Closed mbjones closed 4 years ago
Related to issue #60 for SPDX license lists.
Discussion at ESIP Winter proposed that we evaluate alternatives, including:
Need to discuss and propose an approach.
Note that there are machine-readable versions of the SPDX in RDF, JSON, and other formats here:
https://github.com/spdx/license-list-data
For example, here’s the Apache license details in RDF Turtle:
https://github.com/spdx/license-list-data/blob/master/rdfturtle/Apache-2.0.turtle
Started a new branch for this work, in feature_47_use_spdx_licenses
. See https://github.com/ESIPFed/science-on-schema.org/blob/feature_47_use_spdx_licenses/decisions/47-use-spdx-licenses.md
The draft suggests that the cc URIs can be used as an alternative to the spdx URIs for the cc licenses, but providing two options is not good for interoperability. I suggest that the recommendation is to always provide an spdx URI, and include any others that might be in common use; the sdo:license element value would need to be an array:
"license": [ "http://spdx.org/licenses/CC0-1.0", "https://creativecommons.org/publicdomain/zero/1.0", "CC0-1.0"]

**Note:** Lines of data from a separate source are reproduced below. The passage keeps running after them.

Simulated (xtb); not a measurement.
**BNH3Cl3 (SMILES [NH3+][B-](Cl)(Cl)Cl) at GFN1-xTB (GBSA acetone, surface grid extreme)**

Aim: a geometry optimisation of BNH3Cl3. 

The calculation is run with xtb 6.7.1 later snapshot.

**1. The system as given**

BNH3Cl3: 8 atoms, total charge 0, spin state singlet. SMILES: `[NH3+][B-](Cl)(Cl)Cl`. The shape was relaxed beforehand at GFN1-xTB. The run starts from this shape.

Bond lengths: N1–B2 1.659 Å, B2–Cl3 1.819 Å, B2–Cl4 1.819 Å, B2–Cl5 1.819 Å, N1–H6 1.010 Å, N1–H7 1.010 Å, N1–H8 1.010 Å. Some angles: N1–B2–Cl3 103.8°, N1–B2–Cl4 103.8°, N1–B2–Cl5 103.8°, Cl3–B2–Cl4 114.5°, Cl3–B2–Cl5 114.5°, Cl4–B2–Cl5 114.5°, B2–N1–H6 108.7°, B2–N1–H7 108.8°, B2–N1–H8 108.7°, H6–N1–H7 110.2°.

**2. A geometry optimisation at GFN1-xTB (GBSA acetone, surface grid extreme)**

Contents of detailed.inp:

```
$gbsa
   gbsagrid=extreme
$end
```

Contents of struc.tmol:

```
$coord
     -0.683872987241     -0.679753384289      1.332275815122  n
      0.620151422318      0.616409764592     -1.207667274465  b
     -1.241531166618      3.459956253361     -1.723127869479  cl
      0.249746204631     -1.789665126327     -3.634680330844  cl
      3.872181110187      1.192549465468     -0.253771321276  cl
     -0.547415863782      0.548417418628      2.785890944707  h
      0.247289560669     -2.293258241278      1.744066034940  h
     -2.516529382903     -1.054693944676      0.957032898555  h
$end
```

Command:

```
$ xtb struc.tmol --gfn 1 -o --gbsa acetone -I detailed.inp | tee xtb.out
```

The best way to access spdx is the web page at https://spdx.org/licenses/, but the problem is that the HTTP URIs are not obvious-- you have to pull them out of the links in column 1; the fact that column 2 is labeled 'Identifier' is likely to confuse people thinking that's what they should use (it certainly looks like that is what SPDX is promoting). It would be really useful if we could provide a tabular view that shows the URIs that should appear in the schema.org instances.
@smrgeoinfo I also was thinking that providing multiple URIs for the CC licenses makes sense, although it could introduce inconsistencies. The SPDX records include rdfs:seeAlso
links back to the original CC license URI. But its better to list them both I think. Are there any objections to the suggestion to recommend always providing an SPDX URI?
@smrgeoinfo Regarding the accessibility of the URIs, I agree it's unfortunate that the canonical URI for the SPDX license isn't easily accessible (and differs from the URI of the web page from the table (e.g., https://spdx.org/licenses/Apache-2.0 is the linked data URI that should be used, but the web page is at https://spdx.org/licenses/Apache-2.0.html). In the decision record I suggested that someone could put up a searchable database from the structured data, such as the COR ontology repo, but I think that should be independent of whether we recommend using SPX in the guidance docs. But I will try to clarify how to find the URI in the docs.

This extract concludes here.